BrokenPipeError: [Errno 32] Broken pipe in Windows even with if __name__ == '__main__':

Hello everyone,

I get broken pipeline error when num of workers > 0 in the dataloader. I did look at various solutions (which worked for multiple people) that suggested the code snippet as shown below:

def run():
     # actual code

if __name__ = '__main__':  
       run()

However, this does not seem to work for me. I have a PyTorch version of 1.0.0 , python version of 3.6.8 running on Windows 10 and my GPU details are shown below.

cuda version:
image

Can you please help me with this?

Which terminal / IDE are you using? Could you please post a minimal reproducible example?

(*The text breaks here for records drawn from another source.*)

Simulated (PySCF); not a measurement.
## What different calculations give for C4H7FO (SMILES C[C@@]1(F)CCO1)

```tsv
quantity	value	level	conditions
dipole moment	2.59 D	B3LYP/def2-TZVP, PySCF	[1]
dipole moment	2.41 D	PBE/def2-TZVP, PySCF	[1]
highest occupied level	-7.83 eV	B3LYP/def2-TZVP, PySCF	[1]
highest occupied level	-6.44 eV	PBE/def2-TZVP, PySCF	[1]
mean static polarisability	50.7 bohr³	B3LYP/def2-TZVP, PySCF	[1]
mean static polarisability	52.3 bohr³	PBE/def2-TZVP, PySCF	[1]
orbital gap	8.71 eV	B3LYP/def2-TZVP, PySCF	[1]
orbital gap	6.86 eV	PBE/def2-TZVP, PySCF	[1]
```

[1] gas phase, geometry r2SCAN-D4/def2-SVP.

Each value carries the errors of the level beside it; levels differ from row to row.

I am using Jupyter notebook to simulate this. Here is the minimal reproducible example. Since my input and ouput are of the shape [1700, 402] and [1700,] I used the similar size here.

import torch
import numpy
from torch.utils.data import Dataset, DataLoader
import pdb

# dataset class
class data(Dataset):
    def __init__(self, x, y):
        self.x = x
        self.y = y
        self.len = self.x.shape[0]

    def __getitem__(self, idx):
        return self.x[idx], self.y[idx]

    def __len__(self):
        return self.len

if __name__ == "__main__": 
    device = torch.device("cuda" if torch.cuda.is_available() else "cpu") 
    x = numpy.random.rand(1700,402)
    y = numpy.random.rand(1700)
    dataset = data(torch.Tensor(x),torch.Tensor(y))
    print('the length of the dataset = ', len(dataset))
    
    print ('before loader')
    data_loader = DataLoader(dataset, batch_size = 50, shuffle = True, pin_memory=True, num_workers = 1)
    print ('after loader')
    
    for idxs, (xx, yy) in enumerate(data_loader):
        xx, yy = xx.to(device), yy.to(device)
        print ('idx: {} x: {} y: {}'.format(idxs, xx, yy))

This time, the error is not shown however, the notebook gets stuck without displaying anything . It does print ‘after loader’ after which it gets stuck until I restart the kernel. It works perfectly fine if I set num_workers = 0.

Note: the brokern pipe error is still consistent with my original case.

For Jupyter Notebook, you need to refactor your code a bit more. Please refer to this post for solution. https://medium.com/@grvsinghal/speed-up-your-python-code-using-multiprocessing-on-windows-and-jupyter-or-ipython-2714b49d6fac

1 Like

Thank you for your response. The workaround works for now but I am getting a new error at the line:

p.map(workers.run(used_device), [i for i in range(0,3)])

    642             return self._value
    643         else:
--> 644             raise self._value
    645 
    646     def _set(self, i, obj):

TypeError: 'NoneType' object is not callable

Here is the code snippet from the python file

import torch
import numpy
from torch.utils.data import Dataset, DataLoader
import pdb

class data(Dataset):
    # Constructor
    def __init__(self, x, y):
        self.x = x
        self.y = y
        self.len = self.x.shape[0]

    # Getter
    def __getitem__(self, idx):
        return self.x[idx], self.y[idx]

    # Return the length
    def __len__(self):
        return self.len

def run(device):
    x = numpy.random.rand(1700,402)
    y = numpy.random.rand(1700)
    dataset = data(torch.Tensor(x),torch.Tensor(y))
    print('the length of the dataset = ', len(dataset))
    data_loader = DataLoader(dataset, batch_size = 100, shuffle = True)
    
    for idxs, (xx, yy) in enumerate(data_loader):
        xx, yy = xx.to(device), yy.to(device)
        print ('idx: {} x: {} y: {}'.format(idxs, xx, yy))

this is the code snippet from the Jupiter notebook:

from multiprocessing import Pool
import workers
    
if __name__ == "__main__": 
    used_device = torch.device("cuda" if torch.cuda.is_available() else "cpu")
    num_processors = 2
    p=Pool(processes = num_processors)
    p.map(workers.run(used_device), [i for i in range(0,3)]) 

Can you tell me where the error comes from?

No no no, I don’t think you understand the post. The correct thing is to do is to create a new source file worker.py with all your code in it and then in Jupyter Notebook you call worker.run("cuda"). You don’t need to use multiprocessing manually.

1 Like

That’s exactly what I did. I created a new file workers.py. The data class and run function are in a separate file workers.py which is loaded in the jupyter notebook as import workers.

I did a mistake using multiprocessing pool here. Thanks for notifying me. Now it works smoothly. Cheers.